He seems to have seen himself as a contemporary Galileo, insisting upon empirical truth in the face of “frivolous and irresponsible” gatekeepers. “What is now unfamiliar,” he argued in the BMJ, usually tends to be “not accepted, even despite overwhelming supportive evidence. Thus for generations the earth was traditionally regarded as flat, and those who opposed this notion were bitterly attacked.” Barker wanted the ruling scientific paradigm to make room for the paranormal—or give way.
It wasn’t so implausible, in midcentury Britain, that it just might. A craze for spiritualism and the paranormal had swept the country between the two world wars, and a rash of new technologies that seemed magical (telegram, radio, television, etc.) left many Britons, not unreasonably, to wonder if “supernatural” phenomena like prophecies or telepathy might turn out to be explainable after all. In Barker’s Britain, one quarter of the population had reported believing in some form of the occult. Even Sigmund Freud, nervously protecting the reputation of psychoanalysis, refused to dismiss paranormal activities “in advance” as being “unscientific, or unworthy, or harmful.”
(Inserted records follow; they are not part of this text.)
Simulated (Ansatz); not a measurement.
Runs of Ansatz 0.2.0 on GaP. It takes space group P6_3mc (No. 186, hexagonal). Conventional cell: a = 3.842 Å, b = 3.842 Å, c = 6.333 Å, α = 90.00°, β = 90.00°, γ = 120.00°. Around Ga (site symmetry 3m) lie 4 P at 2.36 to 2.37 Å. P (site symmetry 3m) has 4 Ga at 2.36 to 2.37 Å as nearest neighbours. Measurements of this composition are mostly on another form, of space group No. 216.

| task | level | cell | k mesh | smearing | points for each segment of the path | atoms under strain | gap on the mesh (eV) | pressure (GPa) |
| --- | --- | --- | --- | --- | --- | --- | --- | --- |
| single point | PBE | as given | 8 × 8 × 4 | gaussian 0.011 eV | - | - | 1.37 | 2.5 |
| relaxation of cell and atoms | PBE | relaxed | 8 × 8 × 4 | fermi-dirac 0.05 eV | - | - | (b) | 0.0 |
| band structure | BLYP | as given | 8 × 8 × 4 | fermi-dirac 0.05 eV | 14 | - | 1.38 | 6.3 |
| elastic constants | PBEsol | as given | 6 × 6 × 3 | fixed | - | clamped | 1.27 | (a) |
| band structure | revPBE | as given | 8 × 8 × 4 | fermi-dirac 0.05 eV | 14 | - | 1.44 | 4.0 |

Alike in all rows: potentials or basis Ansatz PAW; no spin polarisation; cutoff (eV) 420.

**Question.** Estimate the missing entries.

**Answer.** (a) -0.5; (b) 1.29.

In physics, too, Knight points out, “the old order of time was collapsing” by midcentury, thanks to developments in relativity as well as quantum mechanics. For experts, time had become less predictable and mechanisms of causation less clear, both subatomically and cosmically. Barker had been formed, in other words, by “a society in which one set of certainties had yet to be eclipsed by another.” Premonitions became understood not in terms of extrasensory perception but simply misperception: the work of cognitive error or misfiring neurons rather than the supernatural.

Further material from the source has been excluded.